Authors being taught in the same Units
Martin à Beckett Boyd was born at Lucerne, Switzerland, in 1893, when his family were on their way home to Australia after one of their periodic trips to England and Europe. His parents, Arthur Merric Boyd (1862-1940) and Emma Minnie Boyd (q.v.) (1858-1936) were both artists of note, while his brothers Merric (1888-1959) and Penleigh (1890-1923) excelled at pottery and painting respectively. On his mother's side Boyd was descended from Gilbert à Beckett, the founder of Punch, while his great grandfather, William à Beckett (q.v.) was first chief justice of Victoria and a poet.
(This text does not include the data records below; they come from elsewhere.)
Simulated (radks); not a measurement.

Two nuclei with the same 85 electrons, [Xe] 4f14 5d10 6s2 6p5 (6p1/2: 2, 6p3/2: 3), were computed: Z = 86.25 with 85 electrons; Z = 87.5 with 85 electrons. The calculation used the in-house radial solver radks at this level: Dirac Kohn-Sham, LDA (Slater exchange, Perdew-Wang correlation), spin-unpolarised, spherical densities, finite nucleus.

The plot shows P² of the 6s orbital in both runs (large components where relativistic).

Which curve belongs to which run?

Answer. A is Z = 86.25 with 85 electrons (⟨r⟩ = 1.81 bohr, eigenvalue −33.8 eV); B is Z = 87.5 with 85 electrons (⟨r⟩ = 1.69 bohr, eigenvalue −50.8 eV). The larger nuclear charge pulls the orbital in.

The 1890s financial crash had a severe effect on the family fortune and so Boyd was educated in Melbourne, at Trinity Grammar School and St John's Theological College, but his theological studies were short lived and in 1913 he joined an architectural firm. He frequented Melbourne social events and also spent a lot of time with his cousins the Weigalls, one of whom, Joan, married Daryl Lindsay (qq.v.) and became famous as the author of Picnic at Hanging Rock. During World War I Boyd served in the Royal Flying Corps. His war experiences had a profound effect on him, as can be seen in his autobiographies A Single Flame (1939) and Day of My Delight (1965) and in the anti-authoritarianism and pacifism in novels such as Lucinda Brayford (1946) and When Blackbirds Sing (1962).
In 1919, after his participation in World War One, Boyd returned briefly to Australia, where he published his book of verse, Retrospect (1920). He was soon back in England, where he spent some time in an Anglican Franciscan monastery, before publishing four novels under the pseudonyms of Martin Mills and Walter Beckett, including The Montforts (1928), which was awarded the first gold medal of the Australian Literature Society. Several more novels were published in the 1930s, under his own name, together with a delightful children's book The Painted Princess (1936). In 1946 Lucinda Brayford, considered by some to be his finest work, was published. Shortly after this he returned to Australia and purchased the old family home 'The Grange' at Berwick, outside Melbourne. He commissioned his nephew, the artist Arthur Boyd (q.v.), to paint murals on the walls of 'The Grange' and in the meantime, after discovering his grandmother's diaries, commenced work on the first of the four novels now known as the "Langton Quartet": The Carboard Crown (1952). A Difficult Young Man (1955); Outbreak of Love (1957) and When Blackbirds Sing (1962) followed. These novels trace the history of the Langton family in England and Australia over a period of 80 years. Boyd's use of a narrator produces a fascinating and complex narrative, but the narrowness of social range in these novels of Anglo-Australian aristocracy has often been criticized. Nevertheless, they are admired for their powerful evocation of time and place and their satire of English and Australian life before World War I.
In the early 1950s Boyd returned to England and eventually he sold 'The Grange'. The house was demolished by the new owners and Arthur Boyd's murals were lost. For the last 15 years of his life, Boyd lived in Rome. A few days before his death on 3 June 1972 he was received into the Catholic Church. The question of Boyd's sexuality has often been raised; however, despite his close friendship with a young Italian man during his years in Rome, there is no conclusive evidence that he ever entered into a relationship.